SVD and best rank-$k$ approximation

linear algebra

I do not understand several parts of the proof in this answer: Proof of Eckart-Young-Mirsky theorem.

  1. How does the statement "we have that there exists an $x \in \mathcal{N}(B) \cap \mathcal{R}(V_{k+1}), \left\lVert x\right\rVert_{2} = 1$" follow from what has come before? The prior statements about the dimensions of $\mathcal{N}(B)$ and $\mathcal{R}(V_{k+1})$ do not seem to clearly indicate anything about their intersection.

  2. How do the equalities "$\left\lVert Ax\right\rVert_{2}^{2} = \sum_{i=1}^{k+1}\sigma_{i}^{2}\left\lvert v_{i}^{*}x\right\rvert^2$" and "$\sigma_{k+1}^{2}\sum_{i=1}^{k+1}\left\lvert v_{i}^{*}x\right\rvert^2 = \sigma_{k+1}^{2}$" follow from what has come before? What is $v_{i}^{*}$ and how does it become involved? And what are these sums? Why is the latter sum apparently equal to $1$?

  3. It says "from $\left\lVert A−A_k\right\rVert^2=\sigma_{k+1}$" – how is that result proved?

Thanks very much for assistance.

Best Answer

In general for two subspaces $U,W$ we have $\dim(U+W) = \dim(U) + \dim(W) - \dim(U \cap W)$. $N(B)$ and $R(V_{k+1})$ are subspaces of $\mathbb{R}^n$ whose dimensions sum to $n+1$, so $$\dim(\mathbb{R}^n) \ge \dim(N(B) + R(V_{k+1})) = \dim(N(B)) + \dim(R(V_{k+1}) - \dim(N(B) \cap R(V_{k+1})$$ implies $\dim(N(B) \cap R(V_{k+1})) \ge 1$.

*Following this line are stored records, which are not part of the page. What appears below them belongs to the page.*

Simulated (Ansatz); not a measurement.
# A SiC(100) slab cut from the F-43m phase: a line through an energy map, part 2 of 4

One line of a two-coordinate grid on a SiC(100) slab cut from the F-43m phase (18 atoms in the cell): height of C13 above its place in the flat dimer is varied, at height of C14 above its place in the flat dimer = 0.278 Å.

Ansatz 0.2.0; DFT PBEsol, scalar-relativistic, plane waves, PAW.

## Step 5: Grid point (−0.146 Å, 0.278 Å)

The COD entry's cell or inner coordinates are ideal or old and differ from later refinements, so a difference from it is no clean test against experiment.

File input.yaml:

The answerer is using the asterisk $*$ to denote conjugate transpose. If you are working only with real numbers, you can just think of it as the transpose $\top$.

It may be more helpful to just write out the SVD of $A$.

$$\|A^\top x\|_2^2 = x^\top A^\top A x = x^\top V \Sigma^\top U^\top U \Sigma V^\top x = x^\top V\Sigma^\top \Sigma V^\top x.$$

$V^\top x$ is a vector whose entries are $v_i^\top x$ for $i=1,\ldots,n$. Note further that because $x \in R(V_{k+1})$, it must be orthogonal to $v_i$ when $i > k+1$, due to orthogonality of $v_1,\ldots, v_n$. So the entries of $V^\top x$ are $v_1^\top x, v_2^\top x, \ldots, v_{k+1}^\top x, 0, \ldots, 0$.

$\Sigma^\top \Sigma$ is a $n \times n$ diagonal matrix with diagonal entries $\sigma_1^2, \sigma_2^2, \ldots$. Thinking about the matrix multiplication $(V^\top x)^\top (\Sigma^\top \Sigma) (V^\top x)$, you will see that this quantity can be written as $\sum_{i=1}^n \sigma_i^2 (v_i^\top x)^2$. Since the addend is zero for $i > k+1$, this equals $\sum_{i=1}^{k+1} \sigma_i^2 (v_i^\top x)^2$.

$\sum_{i=1}^{k+1} (v_i^\top x)^2$ equals $\sum_{i=1}^n (v_i^\top x)^2$ which can be written as $x^\top V V^\top x = x^\top x = \|x\|_2^2=1$.


By definition, $A-A_k = \sum_{i=k+1}^n \sigma_i u_iv_i^\top$, i.e. $A-A_k = U\tilde{\Sigma} V^\top$ where $\tilde{\Sigma}$ is obtained by changing the first $k$ singular values in $\Sigma$ to zero. Recalling that the operator norm $\|M\|_2$ is the largest singular value of $M$, we can simply note that the largest singular value of $A-A_k$ is $\sigma_{k+1}$ to conclude $\|A-A_k\|_2 = \sigma_{k+1}$.